Our Henle blog this year has largely dealt with two themes: we’ve focused, first of all, on the string-quartet genre under the motto “Henle4Strings”; then alongside this, we’ve commemorated several anniversaries of great composers or of great works (composers such as Scriabin, Brahms, Franck, Kuhnau, and Bach’s Well-Tempered Clavier). As the end of the year approaches, these two strands come together in the best contrapuntal manner: today’s blog post is dedicated to the 175th anniversary of the death of Felix Mendelssohn Bartholdy, who died on 4 November 1847 but was able shortly beforehand to finalise his last significant work – the F-minor string quartet op. post. 80.
Strictly speaking, we are memorialising two Mendelssohns in 2022, for also passing away in 1847, on 14 May, half a year before her brother Felix, was his sister Fanny Hensel (née Mendelssohn). To be found, incidentally, in the Henle catalogue is also a volume of enchanting piano works published from her estate for the first time, to which we would expressly like to allude here (HN 392).
What a heavy blow Fanny’s completely unexpected death was for Felix, who idolised his older sister, can hardly be estimated. According to contemporary reports, he sank with a cry to the ground when he got the news. Already in poor health owing to exhausting concert tours and chronic overwork, he was subsequently only a shadow of his former self. The English music writer Henry Chorley, visiting him in August 1847, describes him as a stooped, greatly aged man, haunted by premonitions of death.
Henry F. Chorley: Modern German Music, London, 1854, p. 387; chapter titled “The Last Days of Mendelssohn”.

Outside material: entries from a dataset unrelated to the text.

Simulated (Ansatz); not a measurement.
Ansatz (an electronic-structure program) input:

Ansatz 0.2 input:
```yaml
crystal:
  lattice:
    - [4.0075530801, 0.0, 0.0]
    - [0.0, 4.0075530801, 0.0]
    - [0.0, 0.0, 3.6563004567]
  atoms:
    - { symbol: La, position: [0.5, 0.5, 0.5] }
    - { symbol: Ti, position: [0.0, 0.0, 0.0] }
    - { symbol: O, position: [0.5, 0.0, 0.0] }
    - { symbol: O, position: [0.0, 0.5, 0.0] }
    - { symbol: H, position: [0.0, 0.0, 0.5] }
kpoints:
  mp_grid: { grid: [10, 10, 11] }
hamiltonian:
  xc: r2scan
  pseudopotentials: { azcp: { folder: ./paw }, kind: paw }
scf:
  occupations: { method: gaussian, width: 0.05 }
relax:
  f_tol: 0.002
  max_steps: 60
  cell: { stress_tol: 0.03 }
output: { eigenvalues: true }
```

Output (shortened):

Mendelssohn sought recuperation in Switzerland where he travelled with his family and his brother Paul, first spending the period from the end of June to mid-September in Thun, then in Interlaken. That his productivity soon resumed can be established, contrary to some biographical accounts stating that his creative energy came to a standstill after Fanny’s death. The first indications of work on his last string quartet, the F minor, can be found as early as 6 July, when he made some musical notes in his diary for an ‘Allegro for quartet’, the beginning of the later scherzo. From the end of July onwards, his correspondence again contains increasing allusions to the fact that he was “writing notes”. Henry Chorley reports on his conversations with the composer: “He had composed much music, he said, since he had been at Interlachen; and mentioned that stupendous quartet in F minor […] besides some English service-music for the Protestant church.” To be added here is his intensive work on his opera project Die Lorelei, remaining a fragment, though he notated several complete numbers and extensive sketches and drafts. Dated on the last page of the autograph of the F-minor string quartet is “Interlaken September 1847”, so it is probably not an unreasonable speculation to see in this highly dramatic work full of painful outbursts and mood swings a kind of musical coping with grief.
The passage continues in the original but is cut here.